K: He will be conciliatory. I have that from the tone of his conversation.

P: It was interesting that when you brought up India he said let’s go on from there.

K: They are guilty and they know it. They are a bunch of thugs.

P: Get Laird over. It is important to say we don’t lose ______ on this. I will take some knocks. I don’t mind 5 day strike.

K: The Democrats want to say it took us 4 years to lose. Then whipsaw us.

P: We will set it up well with peace proposal. Then they hit us and we respond by saying you will not drive us out that way. Maybe we will get public support this way.

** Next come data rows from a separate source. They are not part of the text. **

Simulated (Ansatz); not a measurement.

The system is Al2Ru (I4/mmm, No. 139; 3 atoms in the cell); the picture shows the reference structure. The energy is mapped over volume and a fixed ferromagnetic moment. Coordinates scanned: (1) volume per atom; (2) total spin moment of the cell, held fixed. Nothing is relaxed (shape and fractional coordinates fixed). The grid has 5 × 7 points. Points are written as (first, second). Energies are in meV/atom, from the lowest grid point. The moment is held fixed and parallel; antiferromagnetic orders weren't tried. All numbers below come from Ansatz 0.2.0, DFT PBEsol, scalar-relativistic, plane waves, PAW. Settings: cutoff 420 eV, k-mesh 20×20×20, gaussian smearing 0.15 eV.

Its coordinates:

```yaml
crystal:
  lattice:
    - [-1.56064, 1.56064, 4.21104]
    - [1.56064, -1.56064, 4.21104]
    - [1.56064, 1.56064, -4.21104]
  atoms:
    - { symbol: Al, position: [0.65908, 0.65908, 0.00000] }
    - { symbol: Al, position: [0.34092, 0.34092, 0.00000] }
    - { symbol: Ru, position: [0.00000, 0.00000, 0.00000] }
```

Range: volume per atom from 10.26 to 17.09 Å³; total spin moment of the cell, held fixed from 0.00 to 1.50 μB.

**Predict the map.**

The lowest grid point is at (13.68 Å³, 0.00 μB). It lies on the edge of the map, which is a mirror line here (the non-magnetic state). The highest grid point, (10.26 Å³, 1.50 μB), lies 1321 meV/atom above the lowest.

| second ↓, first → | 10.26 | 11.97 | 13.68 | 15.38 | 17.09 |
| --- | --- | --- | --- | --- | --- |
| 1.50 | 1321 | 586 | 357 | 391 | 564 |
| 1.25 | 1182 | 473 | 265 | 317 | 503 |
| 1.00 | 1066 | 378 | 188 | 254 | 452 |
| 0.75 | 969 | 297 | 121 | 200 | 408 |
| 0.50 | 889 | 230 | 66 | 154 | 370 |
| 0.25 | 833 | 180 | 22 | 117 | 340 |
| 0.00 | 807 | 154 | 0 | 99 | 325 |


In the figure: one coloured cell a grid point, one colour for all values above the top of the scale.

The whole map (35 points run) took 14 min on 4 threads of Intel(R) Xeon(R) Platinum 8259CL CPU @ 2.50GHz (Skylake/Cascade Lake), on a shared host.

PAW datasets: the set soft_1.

K: We should and go on the defensive against the Democrats. They had on the “Today” show this morning comments by Muskie and Humphrey on military position of your speech. They only want more efficiency. They didn’t attack frontally. They are all patriotic.

P: ______ if the AF gets some planes. Hit for 2 day cracks.5

K: Two days and stop for 2–3 days and then a day. Mix it up so opponents don’t get set.

P: Really whamp on them.

  1. Source: National Archives, Nixon Presidential Materials, Kissinger Telephone Conversations, Chronological File. No classification marking. All omissions are in the original.
  2. A message to the Chinese Government, along with a “Republic of Vietnam and United States Proposal for a Negotiated Settlement of the Indochina Conflict,” were sent to Paris on January 24 under a covering letter from Haig to Walters. (Ibid., NSC Files, Box 849, For the President’s File—China Trip, China Exchanges) For text of the U.S. message, see Foreign Relations, 1969–1976, volume XVII, China, 1969–1972, Document 186.
  3. Haig traveled to Beijing January 3–10 to prepare for the President’s trip in February. See ibid., Documents 183–184.
  4. See Document 293.
  5. Nixon is referring to plans to launch an air attack on DRV forces concentrated in Kontum Province. Documentation on the operation is in Foreign Relations, 1969–1976, volume VIII, Vietnam, January–October 1972.